In 1995, the Scotts bought Shepperton Studios (Ridley had shot Alien there), and began a programme of improvements; but at the same time they started the LA-based Scott Free Productions. Through this, they moved into television, but Tony tended to still produce through other companies.

The Fan (1996) was an unusual move into more psychological territory, following a deranged baseball fan (Robert De Niro updating Travis Bickle and Rupert Pupkin). Perhaps being an atypical Scott project played against it; it was not a success at the box-office. However, that was corrected by the conspiracy thriller Enemy of the State (1996), which has all the visceral energy of a typical Scott production.

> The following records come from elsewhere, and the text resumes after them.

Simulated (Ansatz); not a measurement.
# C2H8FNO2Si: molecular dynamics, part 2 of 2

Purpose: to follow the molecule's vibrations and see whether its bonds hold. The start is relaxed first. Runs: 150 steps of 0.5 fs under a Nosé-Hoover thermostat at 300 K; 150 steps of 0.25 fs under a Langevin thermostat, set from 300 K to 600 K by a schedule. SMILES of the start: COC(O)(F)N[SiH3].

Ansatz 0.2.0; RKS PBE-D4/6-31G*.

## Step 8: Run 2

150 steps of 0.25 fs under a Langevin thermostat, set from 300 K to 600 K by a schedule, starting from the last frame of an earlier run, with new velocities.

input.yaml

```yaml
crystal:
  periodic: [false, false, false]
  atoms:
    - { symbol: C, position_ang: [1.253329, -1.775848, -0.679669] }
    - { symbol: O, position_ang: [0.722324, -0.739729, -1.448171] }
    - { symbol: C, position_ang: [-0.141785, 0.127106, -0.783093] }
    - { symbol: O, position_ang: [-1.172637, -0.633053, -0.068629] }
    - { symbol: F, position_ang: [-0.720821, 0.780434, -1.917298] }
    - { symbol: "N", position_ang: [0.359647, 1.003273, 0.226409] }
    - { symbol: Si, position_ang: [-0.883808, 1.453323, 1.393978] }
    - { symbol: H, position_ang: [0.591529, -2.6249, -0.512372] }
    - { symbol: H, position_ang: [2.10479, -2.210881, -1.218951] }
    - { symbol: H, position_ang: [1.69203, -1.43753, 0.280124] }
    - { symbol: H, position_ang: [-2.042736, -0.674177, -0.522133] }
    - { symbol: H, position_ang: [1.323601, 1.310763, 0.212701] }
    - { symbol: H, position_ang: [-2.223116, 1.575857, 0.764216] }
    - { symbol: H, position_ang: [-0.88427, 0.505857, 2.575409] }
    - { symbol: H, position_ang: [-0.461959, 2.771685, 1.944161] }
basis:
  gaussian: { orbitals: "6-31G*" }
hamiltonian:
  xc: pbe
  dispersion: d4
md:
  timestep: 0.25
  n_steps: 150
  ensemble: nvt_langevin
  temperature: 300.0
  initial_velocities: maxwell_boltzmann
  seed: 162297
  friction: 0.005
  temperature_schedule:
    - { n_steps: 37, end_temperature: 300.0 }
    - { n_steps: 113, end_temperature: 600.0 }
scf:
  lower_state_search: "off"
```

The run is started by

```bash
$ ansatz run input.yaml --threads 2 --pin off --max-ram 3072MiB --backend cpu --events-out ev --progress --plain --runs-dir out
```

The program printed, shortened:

Spy Game (2001) lured Robert Redford into one of his increasingly rare film appearances, opposite Brad Pitt – though it has more of a feeling of efficiency than passion, a quality that also marked the Mexican kidnap drama Man on Fire (2004).

Scott was an avid thrill-seeker, revelling in fast cars and motorbikes and enjoying rock-climbing – though directing a film was "the most scary, dangerous thing you can do in your life". Domino (2005), telling of how Laurence Harvey's daughter became a bounty hunter, is easily Scott's most frenetic film: the restlessly prowling camera and hyperactive editing that are typical of his work are pushed to the absolute limit. He described it as like "mainlining on adrenalin".

Scott's last three films all starred Denzel Washington: as a time-travelling FBI agent (Déjà Vu, 2006); a New York subway dispatcher (the Walter Matthau role in 2009's remake of The Taking of Pelham 1-2-3); and the engineer aboard a runaway train (Unstoppable, 2010). But perhaps Scott was spreading himself too thinly: they all felt, slightly, like retreads.

Meanwhile, the brothers were moving increasingly into TV, producing the FBI procedural series Numb3rs (2005-2010) and, from 2009 onwards, the legal drama The Good Wife.

Certainly, there was no feeling that he would be hanging up his trademark faded red baseball cap any time soon; as well as a slew of projects in pre- and post-production, there were rumours of a Top Gun sequel.

Anthony David Scott, film director and producer: born North Shields 21 June 1944; married three times (two sons); died San Pedro, California 19 August 2012.